Shares in a number of Chinese companies soared more than 100 per cent on Monday, as the first batch of initial public offerings under a new streamlined listings regime debuted in Shanghai and Shenzhen.
The top gainers among the 10 new launches included Shenzhen CECport Technologies, an electronics distributor, whose shares rose as much as 239 per cent, and Shaanxi Energy Investment, a state-owned electricity group that raised Rmb7.2bn ($1.1bn) from its IPO and whose stock gained as much as 84 per cent.
But financial experts said the massive price gains recorded by the new listings pointed to the need for more comprehensive reforms to China’s equity fundraising rules.
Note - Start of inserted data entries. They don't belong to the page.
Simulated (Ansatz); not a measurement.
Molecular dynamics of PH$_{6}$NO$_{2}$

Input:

“The fact that you have these ridiculous jumps on Day One clearly means companies are being undersold,” said Fraser Howie, an independent analyst and expert on China’s financial system. “This is still a process where there is tremendous [state] oversight and control.”
The new rules aim to streamline IPOs by allowing Chinese companies to debut on the main boards of the Shanghai and Shenzhen stock exchanges without first gaining regulatory approval. They also remove a limit that had capped the IPO price of a company’s stock at 23 times earnings per share and abolish a 44 per cent ceiling on first-day gains, although daily moves will be capped at 10 per cent after the first five sessions.
The latest listings reforms come with China already being the world’s most active market for IPO fundraising, with more than $14.5bn raised in the year to date, or more than four times the total on Wall Street, according to data from Dealogic.
Yi Huiman, chair of the China Securities Regulatory Commission, said at a Monday morning listings ceremony that the reforms represented “comprehensive and fundamental change” and that the first batch of IPOs was “another important milestone in the reform and development of China’s capital markets”.
However, the reforms to remove regulatory approvals and share price caps on the main boards of mainland stock exchanges — known collectively as a “registration-based listings system” — had already been rolled out since 2019 on China’s tech-focused boards, the Star Market in Shanghai and ChiNext in Shenzhen.
A surge in activity on these two boards over recent years reflects a push by policymakers to funnel IPO proceeds to sectors perceived as vital to national security and economic growth. Shanghai mayor Gong Zheng said on Monday that the new regulatory system would “forcefully push” China’s stock market towards better providing capital to priority sectors, as the Star and ChiNext boards already did.
Despite the removal of a formal requirement to obtain listings approval from the CSRC, local brokers say regulators still exert a powerful influence over which companies are granted access to Chinese capital markets. Earlier this year, the securities regulator told bankers it had identified several “red light” industries that should not be allowed to carry out equity fundraising on the main boards in Shanghai and Shenzhen.
Analysts said the triple-digit gains by the companies listing on Monday were likely to be unsustainable.
“It’s the same trading pattern seen with the launch of Star in Shanghai and ChiNext,” said Zhang Qi, an analyst at the Chinese brokerage Haitong Securities. Zhang said traders had bid up shares in the new listings on speculation that the companies enjoyed support from policymakers and that they “would go back to a more rational level after their debut”.